Chapter 9 Overview of Monte Carlo Methods
Obtaining numerical results using repetitive sampling and computing…
According to Murdoch [2000], the term Monte Carlo originally referred to simulations that involved random walks and was first used by Jon von Neumann and S. M. Ulam in the 1940’s.
R provides a rich set of functions for generating random numbers and running Monte Carlo simulations.
This chapter only shows fundamental examples that are grounded on statistical and mathematical theory to establish motivation. In the next chapter, you will learn how to design Monte Carlo experiments that will be useful for your research paper.
9.1 Overview
In this example, we estimate \(\pi\) using random number generation.
Consider a unit circle centered at the origin with radius \(r=1\). The equation for the points that lie inside the unit circle is:
\[ x^2 + y^2 \leq 1 \]
We know that the area of a unit circle is \(\pi\).
Now, let’s focus on the first quadrant, \((x,y \geq 0)\), where the area of the quarter circle is
\[ A_{\text{quarter circle}} = \frac{\pi}{4} \]
The Monte Carlo approach approximates this area by randomly sampling points inside the unit square (which has area = 1), then getting the proportion of points that are inside the quarter circle.
Then the final (estimated) value \(\hat{\pi}\) is 4 times the estimated area of the quarter circle.
The following algorithm can be used to approximate \(\pi\).
Generate \(M\) random points \((x,y)\) where \(x\) and \(y\) are sampled uniformly from \([0,1]\).
Count how many points fall under the quarter unit circle:
\[ x^2 + y^2 \leq 1 \]
The estimated value of \(pi\) is
\[ \pi\approx 4 \times \frac{\text{# of points in the quarter circle}}{\text{total points}} \]
## [1] 3.14664
In fact, we can observe that as the number of Monte Carlo iterations increase, we can obtain an estimate of \(\pi\) that is closer to its actual value.

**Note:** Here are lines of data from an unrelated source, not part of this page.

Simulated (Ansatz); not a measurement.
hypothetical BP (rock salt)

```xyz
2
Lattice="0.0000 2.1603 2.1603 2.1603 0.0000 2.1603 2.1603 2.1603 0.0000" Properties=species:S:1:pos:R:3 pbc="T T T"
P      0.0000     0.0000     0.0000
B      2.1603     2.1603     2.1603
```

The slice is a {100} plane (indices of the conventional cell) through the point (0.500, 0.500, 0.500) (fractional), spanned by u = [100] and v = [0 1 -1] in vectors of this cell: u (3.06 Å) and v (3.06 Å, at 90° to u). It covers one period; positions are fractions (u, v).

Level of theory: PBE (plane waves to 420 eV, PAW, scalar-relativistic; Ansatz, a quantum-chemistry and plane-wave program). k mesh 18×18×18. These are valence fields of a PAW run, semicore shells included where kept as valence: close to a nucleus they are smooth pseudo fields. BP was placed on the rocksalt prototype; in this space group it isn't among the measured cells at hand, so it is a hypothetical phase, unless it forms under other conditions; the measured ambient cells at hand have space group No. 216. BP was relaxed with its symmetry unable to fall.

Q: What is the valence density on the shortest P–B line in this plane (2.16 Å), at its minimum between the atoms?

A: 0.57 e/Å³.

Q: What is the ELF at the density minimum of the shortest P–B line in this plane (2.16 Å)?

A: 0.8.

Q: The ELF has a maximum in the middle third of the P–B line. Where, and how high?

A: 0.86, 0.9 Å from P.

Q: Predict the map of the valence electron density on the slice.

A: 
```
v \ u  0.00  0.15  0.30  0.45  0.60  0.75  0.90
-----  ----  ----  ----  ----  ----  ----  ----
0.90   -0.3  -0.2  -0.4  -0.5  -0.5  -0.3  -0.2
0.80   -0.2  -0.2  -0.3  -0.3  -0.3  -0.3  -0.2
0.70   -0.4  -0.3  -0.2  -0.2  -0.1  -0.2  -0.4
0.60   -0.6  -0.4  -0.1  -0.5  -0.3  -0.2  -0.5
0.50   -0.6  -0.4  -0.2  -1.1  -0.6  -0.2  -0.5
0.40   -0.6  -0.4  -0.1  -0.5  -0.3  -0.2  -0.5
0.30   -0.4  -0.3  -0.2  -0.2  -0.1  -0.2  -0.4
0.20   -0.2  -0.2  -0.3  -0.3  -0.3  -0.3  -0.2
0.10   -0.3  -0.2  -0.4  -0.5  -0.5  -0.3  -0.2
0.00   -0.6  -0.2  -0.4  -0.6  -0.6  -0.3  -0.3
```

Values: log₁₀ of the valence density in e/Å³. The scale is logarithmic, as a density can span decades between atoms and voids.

Today, the Monte Carlo method refers to any simulation that involves the use of random numbers.
9.2 Monte Carlo Probabilities
We can obtain probabilities using Monte Carlo Simulation, based on the concept of a posteriori approach of assigning probabilities.
Suppose you want to obtain the probability \(P(X\leq x)\).
The general idea for obtaining a posteriori probabilities using Monte Carlo simulation is as follows:
Generate \(M\) samples from the population \(F\).
The empirical CDF is given by
\[ F_M(x) = \frac{1}{M}\sum_{m=1}^MI(x_m\leq x) \approx P(X\leq x) \] where \(I(.)\) is the indicator function.
Theorem 9.1 (Glivenko-Cantelli Theorem) \[ \text{As } M \rightarrow\infty, \quad\underset{x\in \mathbb{R}}{\sup}|F_M(x)-F(x)| \rightarrow 0 \text{ almost surely} \]
Example 1: Exponential
Suppose \(X \sim Exp(\lambda = 1/2)\). We know that \(P(X\leq 1) = 1 - \exp(-\frac{1}{2}\cdot 1)\approx 0.39\)
If we sample large amount of times from \(Exp(1/2)\), we know that around \(39\%\) of the generated data will be less than or equal to 1.
## [1] 0.39
To visualize, the following are the pdf of \(Exp(1/2)\) and the histogram of the generated dataset.
The two first bars represent \(39\%\) of the generated dataset. Likewise, the blue shaded area represents \(39\%\) of the total area under the curve and \(x\leq1\).
Alternatively, we can also plot the theoretical and empirical cdf to check if they really look the same.
By Glivenko-Cantelli Theorem, at higher \(n\), the graph of the ecdf should be smoother and will align more to the cdf.
Exercises
Let \(X\) be a random variable that is uniformly distributed over \([−1, 1]\) and \(Y\) is a random variable from \(N(1, 1)\) that is independent of \(X\). Using Monte Carlo Simulation with \(M=1000\) and seed number = 142, what is the probability that \(X + Y > 1.5\)?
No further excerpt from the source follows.